The 2003 ruling marked “a radical departure” from bank holding companies’ past practices, Karen Shaw Petrou, managing partner of Washington-based Federal Financial Analytics, said in an interview.
The Fed is “certainly going out of its way to send a signal,” she said. While it’s hard to predict whether officials will reverse the ruling, “it sounds like it is a real dialing back.”
Inherited Arrangements
JPMorgan, the biggest U.S. bank, inherited electricity sales arrangements in California and the U.S. Midwest in 2008 when it bought failing investment bank Bear Stearns Cos. Its February 2010 purchase of RBS Sempra Commodities LLP’s worldwide oil and metal investments and European power and gas assets was also a distressed transaction. The European Union ordered Royal Bank of Scotland Group Plc to sell its controlling stake in the firm after a taxpayer bailout.
Part of that deal was Liverpool, England-based Henry Bath & Son Ltd., a founding member of the London Metal Exchange in 1877 and the operator of 76 exchange-licensed warehouses in eight countries, according to LME data.
In a November 2005 order allowing JPMorgan to expand into trading physical commodities, the Fed mentioned such possible adverse effects as “undue concentration of resources, decreased or unfair competition, conflicts of interests or unsound banking practices.” All of them would probably be outweighed by the public benefit of introducing new competition to markets for physical commodities and commodity derivatives, according to the order. Derivatives are financial instruments used for speculation or to hedge risks and can derive their value from the prices of commodities.
‘Additional Risks’
The 2005 order also directed JPMorgan to stay out of the business of extracting, storing or transporting commodities to minimize its exposure “to additional risks.”
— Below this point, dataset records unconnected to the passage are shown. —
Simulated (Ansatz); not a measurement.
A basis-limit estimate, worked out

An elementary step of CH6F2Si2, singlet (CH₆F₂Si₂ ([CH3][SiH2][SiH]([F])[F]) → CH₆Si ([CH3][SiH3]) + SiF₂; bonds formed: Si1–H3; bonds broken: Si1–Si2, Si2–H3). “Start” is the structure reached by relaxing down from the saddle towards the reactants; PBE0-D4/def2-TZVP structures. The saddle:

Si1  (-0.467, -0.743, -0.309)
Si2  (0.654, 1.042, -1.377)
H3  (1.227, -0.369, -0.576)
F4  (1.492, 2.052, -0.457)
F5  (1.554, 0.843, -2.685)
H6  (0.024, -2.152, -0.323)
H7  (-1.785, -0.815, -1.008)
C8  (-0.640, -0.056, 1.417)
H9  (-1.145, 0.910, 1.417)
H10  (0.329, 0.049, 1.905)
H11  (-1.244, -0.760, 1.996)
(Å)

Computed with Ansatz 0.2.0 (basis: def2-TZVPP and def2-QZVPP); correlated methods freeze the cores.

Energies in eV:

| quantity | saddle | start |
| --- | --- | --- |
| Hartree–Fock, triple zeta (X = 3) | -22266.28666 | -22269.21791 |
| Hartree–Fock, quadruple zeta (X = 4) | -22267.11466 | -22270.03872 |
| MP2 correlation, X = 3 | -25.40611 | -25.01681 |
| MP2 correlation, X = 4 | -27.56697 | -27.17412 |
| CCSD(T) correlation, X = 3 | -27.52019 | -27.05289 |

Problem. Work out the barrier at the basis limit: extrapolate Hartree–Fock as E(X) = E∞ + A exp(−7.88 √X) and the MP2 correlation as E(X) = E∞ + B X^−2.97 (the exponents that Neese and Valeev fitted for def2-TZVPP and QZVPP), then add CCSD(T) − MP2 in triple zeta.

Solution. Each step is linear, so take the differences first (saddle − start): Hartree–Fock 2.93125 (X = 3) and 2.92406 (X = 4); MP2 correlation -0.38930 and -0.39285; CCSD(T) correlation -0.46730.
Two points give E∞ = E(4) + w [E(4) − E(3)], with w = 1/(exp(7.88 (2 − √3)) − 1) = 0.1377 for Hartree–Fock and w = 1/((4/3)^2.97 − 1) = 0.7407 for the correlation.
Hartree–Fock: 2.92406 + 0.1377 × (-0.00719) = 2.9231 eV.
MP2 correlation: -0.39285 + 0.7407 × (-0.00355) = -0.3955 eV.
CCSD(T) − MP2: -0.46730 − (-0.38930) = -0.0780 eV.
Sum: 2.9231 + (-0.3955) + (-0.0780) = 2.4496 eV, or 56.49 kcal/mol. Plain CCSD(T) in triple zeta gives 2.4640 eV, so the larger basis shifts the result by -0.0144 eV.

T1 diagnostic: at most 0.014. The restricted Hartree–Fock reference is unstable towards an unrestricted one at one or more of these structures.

The central bank has not made public any order showing that it changed its mind. The Fed’s Hagenbaugh declined to comment, beyond saying that supervisory information on an individual bank is confidential. Marchiony, the JPMorgan spokesman, declined to comment. Neither Stephanie Allen, a Commodity Futures Trading Commission spokeswoman, nor Bryan Hubbard, her counterpart at the Office of the Comptroller of the Currency, which oversees retail banks, said they had any knowledge of a waiver.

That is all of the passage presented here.